How to set SMART goals

SMART goals make vague wishes clear and measurable. This will increase your chances of achieving your goals and making your business a success. Learn how to formulate your SMART goals.

SMART goals keep you sharp and focused, whether for individual assignments or an overall communication plan. The SMART method also helps you achieve your goals within a certain period of time.

What are SMART goals?

SMART stands for Specific, Measurable, Achievable, Realistic, and Time-bound. The SMART method will help you set clear and concrete goals. This can also be helpful for defining your goals with a business partner. And if you are working on a freelance basis, SMART goals will help you to stay sharp while working towards your goals.

Formulating SMART goals


Make you goals specific. Mention details and make clear what you have in mind. You can do so by describing what you want to achieve in concrete terms. Do not use words that can be interpreted in multiple ways. This will avoid confusion.

Example: "I want to achieve a turnover of €50,000 in the first year of my shea butter webshop."

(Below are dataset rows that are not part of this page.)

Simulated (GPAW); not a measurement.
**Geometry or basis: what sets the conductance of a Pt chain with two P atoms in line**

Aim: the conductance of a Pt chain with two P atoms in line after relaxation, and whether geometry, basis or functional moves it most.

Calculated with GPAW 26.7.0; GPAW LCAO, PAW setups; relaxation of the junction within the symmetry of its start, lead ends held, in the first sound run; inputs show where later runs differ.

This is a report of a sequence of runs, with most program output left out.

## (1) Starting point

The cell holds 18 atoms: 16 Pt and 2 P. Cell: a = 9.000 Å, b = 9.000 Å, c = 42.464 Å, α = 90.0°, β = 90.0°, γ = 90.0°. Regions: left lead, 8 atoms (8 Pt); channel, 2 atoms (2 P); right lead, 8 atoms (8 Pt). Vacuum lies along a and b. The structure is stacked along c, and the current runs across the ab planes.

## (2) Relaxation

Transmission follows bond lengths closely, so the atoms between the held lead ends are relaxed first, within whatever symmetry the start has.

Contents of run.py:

Link numbers to your goals. For example, think of how much turnover you want to make, the number of transactions, delivery time, or how satisfied your customers are. Express these numbers in percentages or in fixed numbers. Also make sure you can measure these numbers.

Example: "For an annual turnover of €50,000, I need to sell an average of €4,167 per month. That means I need to sell an average of 208 €20 jars of shea butter per month."


That your goal is acceptable is especially important when working with others. Everyone involved in the goal must agree to it. If you work alone, you are the only one who has to stand behind the goal.

Example: "To keep more of the turnover of €50,000, I want to reduce the cost of purchasing by 10%. To this end, I am negotiating with my main supplier."


Your goals have to be achievable. The trick is to set goals that are not too easy, but not unachievable. If the goal is too easy, extra effort is unnecessary. But knowing that you have no way of achieving your goal can be demotivating. A realistic goal is an ambitious challenge, that you are happy to work hard for.

Example: "I have done market research. There are few competitors and the demand for shea butter is rising. I can source my product cheaply. This makes it realistic to offer it at a lower price than the competitor does."


Write down when the activities start and end. A deadline makes planning easier. Then it's time to examine what went well and what could be better. This will help you set new SMART goals.

Example: "I started my webshop this year on 1 July, so by 30 June next year, I want to have achieved my goal."

Stay flexible

The SMART method works for all types of goals. From work to health, and from study to sport. Just be careful that these frameworks do not limit your creativity and freedom. If you are too focused on your SMART goal, you may overlook other opportunities. So consider your goals regularly and adjust them as needed.